Grease Monkeys Victim of Smash-and-Grab
Police looking for two men and Dodge Durango.
EAST ATLANTA VILLAGE — Atlanta police are looking for two men and a Dodge Durango in connection with an early morning Jan. 9 smash-and-grab at Grease Monkeys.
The thieves — two men — smashed the plate glass in the doorway with a piece of cinder block to gain access in the break-in, which occurred at 4:12 a.m.
Grease Monkeys, which opened about a year ago just off the southwest corner of Flat Shoals and Glenwood avenues, lost about $1,000 in merchandise, Joe Grondalski, who is a co-owner of the clothing store.
The thieves stole several racks of button-down shirts branded Rock Steady Nation and a tee shirt line, SAF, which is manufactured by a Griffin-based companym Grondalski said.
They managed to break-in without tripping the alarm.
But they tripped the surveillance cameras, which recorded the entire two-minute incident. He turned over that footage to the police, Grondalski said.
The Grease Monkeys break-in follows three other business burglaries in recent weeks.
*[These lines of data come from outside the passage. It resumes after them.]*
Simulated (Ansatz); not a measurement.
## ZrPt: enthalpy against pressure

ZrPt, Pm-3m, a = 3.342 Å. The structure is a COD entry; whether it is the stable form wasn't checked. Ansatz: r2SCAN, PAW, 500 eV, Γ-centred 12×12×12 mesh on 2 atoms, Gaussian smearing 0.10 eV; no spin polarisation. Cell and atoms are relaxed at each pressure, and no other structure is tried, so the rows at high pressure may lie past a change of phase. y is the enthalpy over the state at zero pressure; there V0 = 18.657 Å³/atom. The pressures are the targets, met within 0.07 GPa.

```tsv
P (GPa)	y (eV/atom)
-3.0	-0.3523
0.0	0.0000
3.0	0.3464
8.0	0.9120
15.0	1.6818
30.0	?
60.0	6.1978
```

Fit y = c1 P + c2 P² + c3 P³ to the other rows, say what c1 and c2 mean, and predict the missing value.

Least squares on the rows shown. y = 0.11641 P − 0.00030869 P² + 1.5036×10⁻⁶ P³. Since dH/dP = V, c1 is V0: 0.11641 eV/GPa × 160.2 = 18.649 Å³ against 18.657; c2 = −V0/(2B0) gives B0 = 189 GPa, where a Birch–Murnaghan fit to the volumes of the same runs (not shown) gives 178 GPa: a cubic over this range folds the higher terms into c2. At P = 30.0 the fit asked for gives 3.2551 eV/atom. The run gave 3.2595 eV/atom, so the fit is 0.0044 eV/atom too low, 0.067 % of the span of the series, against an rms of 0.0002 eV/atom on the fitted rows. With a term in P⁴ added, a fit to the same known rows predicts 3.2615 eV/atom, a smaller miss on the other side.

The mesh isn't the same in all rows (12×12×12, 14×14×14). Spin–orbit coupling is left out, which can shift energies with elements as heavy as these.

On Dec. 30, 2012, armed gunmen broke into the Mercantile and San Francisco Coffee in Candler Park. Thieves broke in using a rock to smash through the glass. In that incident, too, the thieves did not trip the alarm but were caught on surveillance video.
And on Dec. 3, Hodgepodge Coffee House in East Atlanta was burglarized, but in that incident the burglar tripped the alarm.
Chris Murphy
7:11 am on Saturday, January 12, 2013
Uh- any idea how you can smash a window to gain entry and rummage around the premises *without* tripping an alarm??
Péralte Paul
11:04 am on Saturday, January 12, 2013
Most systems trip if someone breaks a door, and separate the sensors or the like. Some systems are wired in a way to trip because the glass itself is broken. The doors in both the Grease Monkeys and Mercantile cases weren't wired that way.